The writing is on the chalk cellar wall. Champagne vineyard prices are up more than five-fold in 25 years. Grape prices are up 80% in 15 years. The region boasts the highest cost of production in the wine world. Yet the price of a bottle of Champagne has risen just 13% in the past decade. Can Champagne continue to churn out the most affordable wines of the fine wine world?
Escalating costs
Did you know that Champagne pays its growers the highest grape price in the world, averaging more than €7 per kilogram, and more than €8 in top grands crus, and rising annually, more than 80% up on 15 years ago?
In the dismal 2017 harvest, Champagne’s largest player, LVMH – maker of Mercier, Moët & Chandon, Ruinart, Veuve Clicquot, Dom Pérignon and Krug – shocked everyone by offering its growers a premium of 6%-7% on the price of grapes, and in some crus as much as 15%, inflating prices across the region.
Even the big players are troubled. ‘This is a problem for us, as we need to follow the price rise, but we cannot increase our ex-cellar price,’ reveals Lanson chef de cave Hervé Dantan. ‘We expect the price of grapes to continue to rise for the next four or five years, and some brands are going to die.’

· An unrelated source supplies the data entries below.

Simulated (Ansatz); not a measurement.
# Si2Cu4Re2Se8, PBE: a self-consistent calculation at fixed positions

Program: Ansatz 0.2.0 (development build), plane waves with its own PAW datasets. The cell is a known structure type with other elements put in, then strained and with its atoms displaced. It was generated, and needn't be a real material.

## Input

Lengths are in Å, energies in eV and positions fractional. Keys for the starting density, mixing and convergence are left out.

The average Champagne vineyard is now valued at more than €1.5 million per hectare, making Champagne the highest-value appellation viticultural land on earth, some 60 times the value (according to SAFER, 2018) of a typical Côtes de Bordeaux vineyard!
Champagne also ranks as the fastest inflating value of France’s wine appellations. Champagne’s top Côte des Blancs and Montagne de Reims grands crus are now fetching up to €4 million per hectare.